Houston voters reject Equal Rights Ordinance

Houston voters reject Equal Rights Ordinance

Houston voters rejected the Houston Equal Rights Ordinance on Tuesday by a margin of 61 to 39 percent. Ordinance No. 2014-530 [text, PDF], known by its opponents as the “bathroom bill,” prohibited discrimination based on sex, race, age, religion, sexual orientation, gender identity and other protected characteristics. The ordinance focused on protection in employment, housing, city contracting and business services but was mainly opposed for allowing transgender people to use bathrooms of their choosing. The Houston City Council initially approved the ordinance in May of last year, but a legal challenge forced the ordinance to require voters’ approval. Opponents’ concern was that sexual predators would pose as transgender individuals in order to access bathrooms. Supporters of the ordinance called this strategy “fear-mongering” and stated that the ordinance provided much-needed legal safeguards in one of the most diverse cities in the US.

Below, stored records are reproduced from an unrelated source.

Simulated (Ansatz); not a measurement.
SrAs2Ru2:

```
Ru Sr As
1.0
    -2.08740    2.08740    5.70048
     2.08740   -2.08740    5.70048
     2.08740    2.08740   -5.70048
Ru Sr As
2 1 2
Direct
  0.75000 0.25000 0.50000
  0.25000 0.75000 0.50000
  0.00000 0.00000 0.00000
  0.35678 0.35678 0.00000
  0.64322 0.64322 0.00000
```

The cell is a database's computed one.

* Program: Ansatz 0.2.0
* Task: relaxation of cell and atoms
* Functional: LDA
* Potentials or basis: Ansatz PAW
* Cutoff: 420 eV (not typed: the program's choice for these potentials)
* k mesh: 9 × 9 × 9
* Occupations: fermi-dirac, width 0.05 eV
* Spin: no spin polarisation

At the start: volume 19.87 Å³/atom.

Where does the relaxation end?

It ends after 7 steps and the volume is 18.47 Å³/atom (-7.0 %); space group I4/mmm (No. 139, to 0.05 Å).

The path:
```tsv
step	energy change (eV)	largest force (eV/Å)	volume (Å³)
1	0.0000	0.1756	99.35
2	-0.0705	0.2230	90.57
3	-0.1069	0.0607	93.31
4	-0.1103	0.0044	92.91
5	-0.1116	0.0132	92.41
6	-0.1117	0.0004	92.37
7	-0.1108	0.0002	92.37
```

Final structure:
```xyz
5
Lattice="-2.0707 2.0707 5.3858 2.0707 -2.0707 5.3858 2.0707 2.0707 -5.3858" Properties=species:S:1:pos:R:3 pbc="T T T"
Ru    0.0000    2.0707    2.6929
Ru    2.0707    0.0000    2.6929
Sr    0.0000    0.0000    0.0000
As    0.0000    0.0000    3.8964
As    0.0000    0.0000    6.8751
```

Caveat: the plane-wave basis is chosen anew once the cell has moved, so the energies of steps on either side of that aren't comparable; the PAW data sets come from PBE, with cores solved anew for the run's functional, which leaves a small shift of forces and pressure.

Earlier this week US Department of Education ruled [JURIST report] that a transgender student in Illinois could have access to the locker room of their gender identity. US Secretary of Defense Ashton Carter in July announced [JURIST report] a comprehensive plan to move in the direction of allowing transgender troops to serve in the military. Also in July Ireland passed the Gender Recognition Bill [JURIST report] to allow transgender people over 18 legal recognition of their preferred gender and changes in their birth certificate. In March Utah lawmakers unveiled legislation (SB 0296) [JURIST report] that balances religious rights and protections against LGBT discrimination in the workplace and housing. In July 2014 President Obama signed an executive order [JURIST report] barring federal contractors from discriminating on the basis of sexual orientation or gender identity. In August 2013 California Governor Jerry Brown signed a bill [JURIST report] into law protecting transgender public students, allowing them to participate in sex-segregated activities consistent with their own gender identity.